Why living up to stereotypes matters in University access work
“I mean look at me, I’m a mess; I’m literally the embodiment of white male privilege”
For context, my friend was explaining why they didn’t believe themselves to be “access material”. I found it both funny and sad, because in theory, access work is supposed to be open to everyone. However, they were right. Their scathing self-assessment captures one of the biggest problems facing access at Cambridge. As an institution fundamentally trying to sell itself, Cambridge frequently fails to tailor its work to their specific target audiences from working class backgrounds.
As a northern student from a ‘severely deprived’ low-income state school, I write from personal experience. Although I can never understand the thoughts of every minority, I have an insight into one or two. What I do know is that every community that Cambridge is trying to reach with its programmes has their own individual preconceptions and prejudices. The university should confront these head on rather than add fuel to the already socially destructive fire.

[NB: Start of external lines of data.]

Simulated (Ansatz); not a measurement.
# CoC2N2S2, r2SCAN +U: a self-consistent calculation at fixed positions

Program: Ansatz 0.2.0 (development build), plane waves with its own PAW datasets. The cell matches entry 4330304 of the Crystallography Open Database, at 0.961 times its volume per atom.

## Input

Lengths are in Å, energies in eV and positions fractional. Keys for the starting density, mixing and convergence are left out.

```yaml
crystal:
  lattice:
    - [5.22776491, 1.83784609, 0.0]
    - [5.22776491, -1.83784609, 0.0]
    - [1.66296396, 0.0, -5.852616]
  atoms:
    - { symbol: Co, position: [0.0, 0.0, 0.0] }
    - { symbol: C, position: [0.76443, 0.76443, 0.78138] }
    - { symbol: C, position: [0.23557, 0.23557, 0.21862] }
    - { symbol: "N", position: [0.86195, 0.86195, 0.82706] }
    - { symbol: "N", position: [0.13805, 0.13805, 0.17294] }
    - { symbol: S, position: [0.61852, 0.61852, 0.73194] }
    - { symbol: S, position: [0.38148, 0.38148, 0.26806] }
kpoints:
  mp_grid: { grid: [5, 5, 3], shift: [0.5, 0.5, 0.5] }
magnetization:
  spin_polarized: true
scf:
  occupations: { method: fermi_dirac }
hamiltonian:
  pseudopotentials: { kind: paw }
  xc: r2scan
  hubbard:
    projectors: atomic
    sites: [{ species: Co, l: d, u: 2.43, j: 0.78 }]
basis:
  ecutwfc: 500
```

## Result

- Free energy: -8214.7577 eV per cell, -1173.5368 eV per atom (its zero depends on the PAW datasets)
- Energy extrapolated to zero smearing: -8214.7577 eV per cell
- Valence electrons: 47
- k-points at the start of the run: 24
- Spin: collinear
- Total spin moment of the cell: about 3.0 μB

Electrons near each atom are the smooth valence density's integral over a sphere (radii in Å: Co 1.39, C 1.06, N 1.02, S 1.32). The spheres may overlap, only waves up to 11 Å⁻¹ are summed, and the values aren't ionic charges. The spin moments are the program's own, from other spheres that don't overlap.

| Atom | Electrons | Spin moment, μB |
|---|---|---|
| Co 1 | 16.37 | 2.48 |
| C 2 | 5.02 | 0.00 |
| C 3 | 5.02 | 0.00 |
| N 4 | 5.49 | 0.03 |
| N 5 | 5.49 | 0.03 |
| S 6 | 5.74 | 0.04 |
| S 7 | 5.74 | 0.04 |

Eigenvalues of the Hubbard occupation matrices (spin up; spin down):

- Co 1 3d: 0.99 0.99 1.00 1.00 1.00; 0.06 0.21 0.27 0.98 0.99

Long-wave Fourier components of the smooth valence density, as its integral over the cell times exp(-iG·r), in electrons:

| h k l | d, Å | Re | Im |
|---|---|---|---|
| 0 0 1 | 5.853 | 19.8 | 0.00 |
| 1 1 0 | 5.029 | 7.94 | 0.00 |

If we flashback to when I was 17, you’d find me sat in a school hall with 200 others. Some of us focused on UCAS, but the majority simply did not give a shit. We were sent to the hall to be inspired, to get a taste of what ‘Oxbridge’ could be like. And in he came, wearing a dinner scarf, salmon pink chinos and passionately telling us about his college’s cheese society. Bless him. Cambridge University sent this good-intentioned student to the wolves; with these wolves being made up of feelings of inadequacy, premature impostor syndrome and in all honesty, a large chip on their shoulder in the shape of the south.
The gap between the North-West and Cambridge got bigger and bigger, and through no fault of his own, this salmon-pink student simply fulfilled a stereotype and if anything, made Oxbridge more inaccessible.
Part of me wants to believe that this was an error; that there was no alternative; that for this poor state school up north, salmon pink was all Cambridge had to offer. Yet I know this isn’t true. I know for a fact that there was a student in Cambridge more suited to salmon-pink’s role – be that through their accent; their background or even their interests. The university’s failure to foresee this resulted in the alienation of students who had serious potential.
As a university, and as a society in general, we are rightly trying to eradicate labels. Yet where Access is concerned, labels have power. When advertising for Access volunteers, there is no harm in specifying the kind of student that would be best suited to the role. They should be tailored to the specific cases of outreach, with the criteria for each volunteer being based on the demographic of the school, resulting in better Access, better relationships and a better experience for all involved.
A huge psychological barrier to Cambridge is lack of self-belief; as a young student, regardless of background, you want to see someone who you can relate to and whose past and present situation doesn’t seem so far removed from your own.
In our mission to dispel myth and stereotype and reach enough people so that the ‘minorities’ are no longer that, we have to acknowledge that they exist in the first place.